Obama, Sarkozy and Cameron skipped the opening ceremonies for the International Year of Chemistry in Philly, Paris and London, but props go to Germany’s head of state, Angela Merkel–formerly a theoretical physicist/chemist herself–for showing up at the IYC shindig here in Berlin today.
She said some things we’ve heard before, such as how chemists could help solve energy problems (with, say, nanotechnology) and how they already had (by developing energy efficient materials for improved housing insulation, for example). She also talked about Marie Curie as a role model, the promise of young scientists and the irony of the public’s not entirely positive perception of chemicals given that we’re all composed of them.
But instead of rushing in and out, Merkel stayed around long enough to award three teams of very cute elementary students awards for a competition called Formula One. Effectively, the teams had to build a chemical battery and then race a home-made car for 20 meters. And again, instead of shaking everybody’s hand and moving along, she grabbed the moderator’s mic and started interviewing the kids about their projects. Pretty classy.

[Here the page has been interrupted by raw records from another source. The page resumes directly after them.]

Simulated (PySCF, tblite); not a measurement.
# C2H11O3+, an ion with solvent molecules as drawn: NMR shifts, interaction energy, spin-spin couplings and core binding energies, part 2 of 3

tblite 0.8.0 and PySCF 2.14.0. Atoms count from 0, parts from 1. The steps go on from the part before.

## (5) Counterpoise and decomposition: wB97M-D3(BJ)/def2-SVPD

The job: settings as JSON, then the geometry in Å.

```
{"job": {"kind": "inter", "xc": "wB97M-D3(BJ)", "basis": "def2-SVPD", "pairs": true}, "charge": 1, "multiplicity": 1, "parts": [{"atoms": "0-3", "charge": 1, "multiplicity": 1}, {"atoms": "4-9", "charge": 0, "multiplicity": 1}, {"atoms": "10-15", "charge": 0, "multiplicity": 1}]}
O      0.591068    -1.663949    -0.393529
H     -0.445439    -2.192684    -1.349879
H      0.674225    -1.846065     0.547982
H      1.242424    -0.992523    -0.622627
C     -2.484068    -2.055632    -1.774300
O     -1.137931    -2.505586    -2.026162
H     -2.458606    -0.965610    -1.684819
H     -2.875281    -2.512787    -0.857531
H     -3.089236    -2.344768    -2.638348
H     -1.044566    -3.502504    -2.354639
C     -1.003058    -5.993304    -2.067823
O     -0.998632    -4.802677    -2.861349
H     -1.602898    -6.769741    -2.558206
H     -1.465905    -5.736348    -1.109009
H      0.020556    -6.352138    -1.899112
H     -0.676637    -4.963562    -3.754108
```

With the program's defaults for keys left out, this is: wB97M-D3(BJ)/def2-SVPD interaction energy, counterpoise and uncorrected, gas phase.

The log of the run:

Organizers chose the lovely Radialsystem as their IYC launching site. The red-brick water pumping station nestles the Spree River right at the border of the former East and West Berlin. It was renovated in 2006 into a space for the arts and renamed Radialsystem. There’s lots of dance and theater to be seen here, but the last time I stopped by was to listen to some guy’s brain (alpha) waves as he sat on stage with headphones, himself listening to a sequence of conversations which ranged from boring bureaucratic negotiations to presumably more interesting bedroom dialogues. This is also where Merkel spoke at the 2009 Falling Walls conference, on the 20th anniversary of the fall of the Berlin Wall, where scientists gathered to discuss the ”walls” that needed to fall in science to improve the world.
After Merkel’s speech and the Formula One awards, there was another “let’s show off cute kids doing science to the audience” episode, which involved a bunch of eight-year-olds extracting dye from red cabbage–a doubly Deutsch activity given the country’s obsession with cooked red cabbage and their early dominance of synthetic dye chemistry.
Apparently, getting a ticket to the opening was something of a challenge (although riff-raff journalists were welcome in the press section), and not unsurprisingly, a healthy dose of the German academic and industrial chemistry community were in the audience or on stage.
It was actually all sometimes a bit surreal because the 350-strong audience was mostly middle-aged men in suits watching cute kids on stage while a Wellness Center musak soundtrack provided inspiration.
Well, as they say here, Es lebe der Unterschied (Vive la difference). So welcome, International Year of Chemistry, to Germany.